From the CVE it's clear that the vulnerability is due to RoR trying to do parameter quoting itself rather than enforcing prepared statement and relying on the database driver to quote. This is common in convenience frameworks.
So, it's the difference between the following Python-style pseudo-code.
connection.execute("SELECT * FROM table WHERE x = ?", (paras)) <- as safe as the DB can make it
connection.execute("SELECT * FROM table WHERE x = …") <- only as good as you can make it.
Unless audited - and even then it's only as safe as your confidence in the audit.
Unauthorised remote users is the least of the security worries. You stil have to worry about maliciously clueless local users and they're stilll the majority of a security admin's problems.
(Some of the stuff they attempt to do with personally identifiable data would make any DPA admin's hair turn prematurely grey.)
That's not really fair to Ruby (the programming language) though, this is a failure of Rails (the application framework). You can write insecure applications in Java, too.
Though the point is that Java doesn't need an extra application framework. Java itself has its own framework, which does most of the low and mid-level stuff out of the box. Rails, Maven and other craptastic frameworks were built for platforms where there is no base framework within the language/platform: Ruby, PHP, you name it.
Though the point is that Java doesn't need an extra application framework.
Ah. I must have imagined J2EE engines, then.
Java itself has its own framework, which does most of the low and mid-level stuff out of the box.
As does Ruby. For that matter, if you use JRuby, you have the whole Java framework.
Rails, Maven and other craptastic frameworks were built for platforms where there is no base framework within the language/platform: Ruby, PHP, you name it.
Nonsense. Rails does exist because the base Ruby language doesn't include a modular MVC web server framework, but then neither does J2SE. Maven is a build system - I have no idea why you're lumping it in here. PHP has a "framework", if you can call it that, of random functions loosely adapted from other languages or based on whatever idea someone at Zend had at three o'clock in the morning. All of these languages have a zillion add-on packages written by third-party contributors, of wildly varying quality.
There's no qualitative difference among the languages themselves in this regard.
Now, Rails does have many shortcomings - but that's not due to some failing in Ruby. Putting the whole MVC web serving architecture into the base language would be stupid and a complete failure to separate concerns properly.
And Ruby doesn't "need" Rails to be used as a server-side web application engine either. Rails is popular, but it's by no means mandatory for the task.
Also, isn't targeting web servers a little risky for botnet admins. Think about it, they are far more likely to actually be administered by someone who knows what theya re doing and monitors incoming/outgoing traffic, whereas home connections - well most people don't know or care what is going in/out as long as they get their facebook.

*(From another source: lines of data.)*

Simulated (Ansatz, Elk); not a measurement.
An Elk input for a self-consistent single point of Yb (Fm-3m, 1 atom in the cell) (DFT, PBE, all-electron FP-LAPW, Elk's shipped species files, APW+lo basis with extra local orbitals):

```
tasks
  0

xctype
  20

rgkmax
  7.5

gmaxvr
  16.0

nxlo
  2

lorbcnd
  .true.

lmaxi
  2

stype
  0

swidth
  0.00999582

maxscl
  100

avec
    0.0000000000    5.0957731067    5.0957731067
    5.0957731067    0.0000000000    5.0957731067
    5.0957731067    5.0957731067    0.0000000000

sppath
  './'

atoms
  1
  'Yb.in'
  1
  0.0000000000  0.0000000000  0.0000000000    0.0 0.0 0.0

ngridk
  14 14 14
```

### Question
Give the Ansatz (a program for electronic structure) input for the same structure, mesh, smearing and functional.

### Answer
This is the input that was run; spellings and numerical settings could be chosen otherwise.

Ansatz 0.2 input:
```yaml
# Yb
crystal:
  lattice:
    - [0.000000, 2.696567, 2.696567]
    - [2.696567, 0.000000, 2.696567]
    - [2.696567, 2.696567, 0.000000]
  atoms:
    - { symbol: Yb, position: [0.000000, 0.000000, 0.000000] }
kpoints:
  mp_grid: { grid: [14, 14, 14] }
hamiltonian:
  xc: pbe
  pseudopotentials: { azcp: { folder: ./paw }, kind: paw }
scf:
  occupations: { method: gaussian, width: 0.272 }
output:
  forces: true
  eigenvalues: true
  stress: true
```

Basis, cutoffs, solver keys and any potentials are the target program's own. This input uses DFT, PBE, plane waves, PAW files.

I don't think it matters much. Don't put too much faith in server admins knowing security that well.
Webservers are simply easier to find and, therefore, attack than home computers. Once compromised they probably have access to lots more bandwidth. On the other hand good ISPs will probably have monitoring in the data centre which should notice traffic spikes or the installation of certain types of exploits and may proactively shutdown compromised resources.
"Webservers are simply easier to find and, therefore, attack than home computers."
TBH I wouldn't be surprised if the zombie controllers specifically targetted mega-hosting outfits like rackspace, given a concentration of clueless users in these kinds of environs, often under multiple layers of reseller.
It's hard to track spikes in this kind of environment unless you want hundreds of false alarms per hour.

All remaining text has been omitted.